Clinton's "flute for India"

John Clinton (1810–1864) was an English flutist and flute manufacturer. He was one of the first advocates of the conical Boehm flute In England, in the 1840's, but became disenchanted with it. When the right to manufacture Boehms's 1847 version was given to Rudall & Rose, Clinton introduced a number of his own models, most of which he termed "Equisonant".

Some wonderful pages of information on Clinton and his flutes are: The life and work of John Clinton by Adrian C. Duncan and Terry McGee.

One of his marketing efforts was the "Flute for India". An 1860 advertisement is shown below. (Click on the image for a larger version, one that can be read. Also see Terry McGee's pages.)

Unlike the equisonant flute, the flute for India was an ordinary simple system instrument: an eight-key, large-holed English flute. But it was made in metal to avoid damage by extreme climates.
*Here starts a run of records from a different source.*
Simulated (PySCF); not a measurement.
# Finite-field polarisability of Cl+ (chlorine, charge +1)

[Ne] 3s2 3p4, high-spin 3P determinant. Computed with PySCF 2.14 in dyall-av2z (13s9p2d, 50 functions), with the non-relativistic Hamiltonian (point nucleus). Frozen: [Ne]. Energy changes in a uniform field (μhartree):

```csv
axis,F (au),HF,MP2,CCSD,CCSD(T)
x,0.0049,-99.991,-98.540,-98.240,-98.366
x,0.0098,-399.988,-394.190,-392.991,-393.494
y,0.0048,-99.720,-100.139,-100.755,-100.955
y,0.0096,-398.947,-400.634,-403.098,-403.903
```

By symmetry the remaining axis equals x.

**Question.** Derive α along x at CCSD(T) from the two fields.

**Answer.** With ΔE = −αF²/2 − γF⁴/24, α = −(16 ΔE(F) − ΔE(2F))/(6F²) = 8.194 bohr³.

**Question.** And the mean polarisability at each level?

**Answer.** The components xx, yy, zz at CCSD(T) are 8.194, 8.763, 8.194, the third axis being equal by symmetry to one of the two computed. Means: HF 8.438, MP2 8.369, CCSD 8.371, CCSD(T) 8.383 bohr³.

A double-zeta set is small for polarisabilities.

It sounds more-or-less like any large-holed wooden English flute of the time. After hearing it, a modern flutist friend once said that it was the strongest evidence that the material of a flute does not much affect the tone that I could present.

The conical bore is especially visable due to the thin metal walls. The tone holes must be built up, in part so that the key pads will seat well, but also because the height of the "chimney" is critical to the tone, and the whole accoustic design, of a flute. The area surrounding the G# key is shown below.

The area surrounding the embouchure hole was built up as well, in this case with an ivory "barrel embouchure".